Maybe you have seen something like this when observing the log likelihood derivations for multivariate Gaussians

\( \ln p(X|\mu, \Sigma) = \frac{1}{2}\ln|\Sigma|- \frac{1}{2}X^{T}\Sigma^{-1}X + const = \frac{1}{2}\ln|\Sigma| - \frac{1}{2}Tr(\Sigma^{-1}XX^{T}) + const \)

and you wondered where that \(Tr\) came from. Here you can find a great explanation but I thought I would write it down for myself as well.

The exponential term in the multivariate Gaussian can be rewritten with a trace term i.e.

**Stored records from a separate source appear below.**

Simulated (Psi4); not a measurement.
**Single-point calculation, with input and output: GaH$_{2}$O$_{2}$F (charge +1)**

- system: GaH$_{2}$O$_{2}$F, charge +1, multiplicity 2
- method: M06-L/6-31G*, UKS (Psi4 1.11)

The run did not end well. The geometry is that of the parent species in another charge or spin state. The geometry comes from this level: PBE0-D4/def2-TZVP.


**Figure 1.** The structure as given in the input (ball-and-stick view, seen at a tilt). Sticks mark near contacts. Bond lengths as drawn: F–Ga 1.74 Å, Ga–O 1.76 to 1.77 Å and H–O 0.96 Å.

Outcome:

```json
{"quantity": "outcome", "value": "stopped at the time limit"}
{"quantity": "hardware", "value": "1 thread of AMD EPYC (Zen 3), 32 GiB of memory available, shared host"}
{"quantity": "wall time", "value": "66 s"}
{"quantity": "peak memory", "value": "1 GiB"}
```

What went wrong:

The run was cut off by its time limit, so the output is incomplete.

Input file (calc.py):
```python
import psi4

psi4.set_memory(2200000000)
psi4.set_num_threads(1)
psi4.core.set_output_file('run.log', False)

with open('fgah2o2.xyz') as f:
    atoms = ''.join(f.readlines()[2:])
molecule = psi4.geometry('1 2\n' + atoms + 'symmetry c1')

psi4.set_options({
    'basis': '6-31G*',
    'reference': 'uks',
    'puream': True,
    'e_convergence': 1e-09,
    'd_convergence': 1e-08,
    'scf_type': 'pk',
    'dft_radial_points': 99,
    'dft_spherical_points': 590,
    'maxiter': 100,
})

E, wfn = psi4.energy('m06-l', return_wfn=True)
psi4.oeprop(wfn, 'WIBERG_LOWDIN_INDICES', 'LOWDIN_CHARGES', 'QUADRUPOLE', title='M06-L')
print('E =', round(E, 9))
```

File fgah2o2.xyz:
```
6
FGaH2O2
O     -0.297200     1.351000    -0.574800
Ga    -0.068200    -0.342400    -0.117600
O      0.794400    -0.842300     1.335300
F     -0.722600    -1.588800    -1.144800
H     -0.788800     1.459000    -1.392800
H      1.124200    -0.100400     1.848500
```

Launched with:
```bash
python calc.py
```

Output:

\(x^{T}\Sigma^{-1}x = tr(\Sigma^{-1}) x x^{T})\)

This comes from two neat properties of the trace

- \(tr(AB) = tr(BA)\) if all dimensions work out.
- \(tr(c) = c\) when \(c\) is a constant i.e. a \(1\times1\) matrix.

Looking at the exponential term in the Gaussian we realize that it is just a \(1 \times 1\) matrix meaning that we can write

\( x^{T}\Sigma^{-1}x = tr(x^{T}\Sigma^{-1}x) = tr(\Sigma^{-1} x x^{T})\)